The measure has been introduced repeatedly since 2007. The Government Accountability Office has documented that over years of congressional blockage, hundreds of suspected terrorists on the watchlist bought guns.

Another bill that would have expanded background checks to gun show and online firearms sales to screen out convicted felons and the mentally ill also failed on Thursday. The four Republican senators running for president — Ted Cruz, Marco Rubio, Rand Paul and Lindsey Graham — all turned up to vote against these common-sense measures.

“If you need proof that Congress is a hostage to the gun lobby, look no further than today’s vote,” said Senator Dianne Feinstein, who sponsored the terror watchlist measure.

In the hours after the attack in San Bernardino on Wednesday, President Obama specifically mentioned that legislation as an important security measure. “Those same people who we don’t allow to fly can go into a store in the United States and buy a firearm, and there’s nothing that we can do to stop them. That’s a law that needs to be changed,” he said on CBS News. The George W. Bush administration backed the terrorist-list bill in 2007.

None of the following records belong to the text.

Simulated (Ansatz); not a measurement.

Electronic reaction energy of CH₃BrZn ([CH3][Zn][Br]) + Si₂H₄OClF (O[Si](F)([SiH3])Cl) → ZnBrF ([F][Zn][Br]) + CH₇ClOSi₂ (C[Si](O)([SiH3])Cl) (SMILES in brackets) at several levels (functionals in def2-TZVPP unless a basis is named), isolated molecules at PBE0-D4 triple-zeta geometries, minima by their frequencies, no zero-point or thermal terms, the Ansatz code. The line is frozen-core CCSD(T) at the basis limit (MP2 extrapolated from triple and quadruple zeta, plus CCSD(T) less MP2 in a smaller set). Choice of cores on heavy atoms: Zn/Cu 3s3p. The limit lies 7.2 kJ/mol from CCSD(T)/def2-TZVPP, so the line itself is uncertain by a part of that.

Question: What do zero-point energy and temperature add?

No matter. The House speaker, Paul Ryan, issued his party’s weak defense of arming potential terrorism suspects on Thursday morning: “I think it’s very important to remember people have due process rights in this country, and we can’t have some government official just arbitrarily put them on a list.” Mr. Ryan’s Senate colleagues demonstrated that they are more worried about the possibility that someone might be turned away from a gun shop than shielding the public against violent criminals.

At the Republican Jewish Coalition’s conference on Thursday, the Republican presidential candidates offered little but political attacks. Senator Cruz immediately blamed Mr. Obama: “Coming on the wake of the terror attack in Paris, this horrific murder underscores that we are at a time of war, whether or not the current administration realizes it or is willing to acknowledge it, our enemies are at war with us and I believe this nation needs a wartime president to defend it.”

Gov. Chris Christie injected more fear: “The president continues to wring his hands and say ‘we’ll see,’ but those folks dressed in tactical gear with semiautomatic weapons came there to do something. We need to come to grips with the idea that we are in the midst of the next world war.”

From Jeb Bush, a bizarre slam: “The brutal savagery of Islamic terrorism exists, and this president and his former secretary of state cannot call it for what it is.”

And Donald Trump, true to his birther views, insinuated that Mr. Obama was hiding something: “Radical Islamic terrorism. We have a president that refuses to use the term. He refuses to say it. There’s something going on with him that we don’t know about.”

Since the Paris attacks, Republicans have been trying to outdo each other in describing how they’d crack down on global terrorism. But when a mass shooting at home calls attention to laws that put guns into the hands of suspected terrorists, they ask for a moment of silence, while taking action that speaks volumes.